Consequently, Ms. Gavin lacks standing to prevent the
disbursement of, or attachment to, the Policy benefits.5 Because
Plaintiff lacks standing to sue, the Complaint is dismissed.
IV.
CONCLUSION
For the foregoing reasons, the Court GRANTS IN PART
defendant Prudential’s motion to dismiss the Complaint.
Plaintiff’s Complaint is DISMISSED WITH PREJUDICE as to all
defendants. Having found sufficient grounds to grant the motion
on Rule 12(b)(1) grounds, the Court does not reach Prudential’s
other arguments. An appropriate Order accompanies this
Memorandum Opinion.
Signed:
5
Emmet G. Sullivan
United States District Judge
November 5, 2014
Plaintiff fails to state a claim for much the same reasons the
Court has found she lacks standing. The D.C. Circuit has not had
occasion to apply 38 U.S.C. § 1970, but other courts differ in
their treatment of SGLI benefits cases. Some are resolved on
12(b)(1) grounds, as here, and others for failure to state a
claim or on summary judgment. See, e.g., Mills v. Prudential
Ins. Co. of Am., 856 F. Supp. 2d 1218, 1224 (D. Colo. 2012)

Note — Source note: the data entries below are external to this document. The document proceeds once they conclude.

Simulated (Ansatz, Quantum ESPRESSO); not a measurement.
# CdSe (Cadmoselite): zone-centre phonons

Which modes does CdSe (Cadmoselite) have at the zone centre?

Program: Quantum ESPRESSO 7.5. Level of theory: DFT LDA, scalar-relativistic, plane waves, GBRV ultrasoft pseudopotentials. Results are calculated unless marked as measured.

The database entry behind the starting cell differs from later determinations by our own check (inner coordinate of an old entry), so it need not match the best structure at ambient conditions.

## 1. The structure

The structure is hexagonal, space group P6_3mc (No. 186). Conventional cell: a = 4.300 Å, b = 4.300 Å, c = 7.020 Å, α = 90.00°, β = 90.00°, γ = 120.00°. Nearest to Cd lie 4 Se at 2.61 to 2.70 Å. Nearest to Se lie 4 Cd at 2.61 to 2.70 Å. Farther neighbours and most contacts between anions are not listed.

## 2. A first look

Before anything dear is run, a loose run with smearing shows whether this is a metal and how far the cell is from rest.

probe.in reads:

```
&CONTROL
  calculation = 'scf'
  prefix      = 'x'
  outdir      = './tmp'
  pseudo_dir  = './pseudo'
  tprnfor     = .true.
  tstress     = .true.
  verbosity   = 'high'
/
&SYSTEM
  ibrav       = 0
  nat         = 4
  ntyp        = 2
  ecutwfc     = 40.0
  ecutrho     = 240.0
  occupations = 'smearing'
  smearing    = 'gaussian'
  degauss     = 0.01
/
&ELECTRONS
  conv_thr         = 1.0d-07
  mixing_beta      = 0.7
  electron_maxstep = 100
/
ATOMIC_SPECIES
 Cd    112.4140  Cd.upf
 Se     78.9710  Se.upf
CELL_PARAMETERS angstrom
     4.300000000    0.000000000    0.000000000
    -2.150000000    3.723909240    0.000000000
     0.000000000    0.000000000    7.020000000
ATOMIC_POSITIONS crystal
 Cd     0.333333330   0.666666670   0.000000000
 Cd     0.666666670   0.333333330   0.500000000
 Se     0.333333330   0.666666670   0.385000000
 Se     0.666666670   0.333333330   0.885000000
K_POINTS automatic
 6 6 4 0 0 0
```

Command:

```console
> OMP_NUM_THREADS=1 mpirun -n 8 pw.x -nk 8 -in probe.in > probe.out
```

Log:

(dismissing plaintiff’s challenge to SGLI beneficiaries on
12(b)(6) grounds); Dachtler v. Anderson, 772 F. Supp. 2d 1301
(D. Nev. 2011) (dismissing negligence and constructive trust
claims on 12(b)(6) grounds). Ms. Gavin’s claims alternatively
are dismissed pursuant to Rule 12(b)(6) as to all defendants.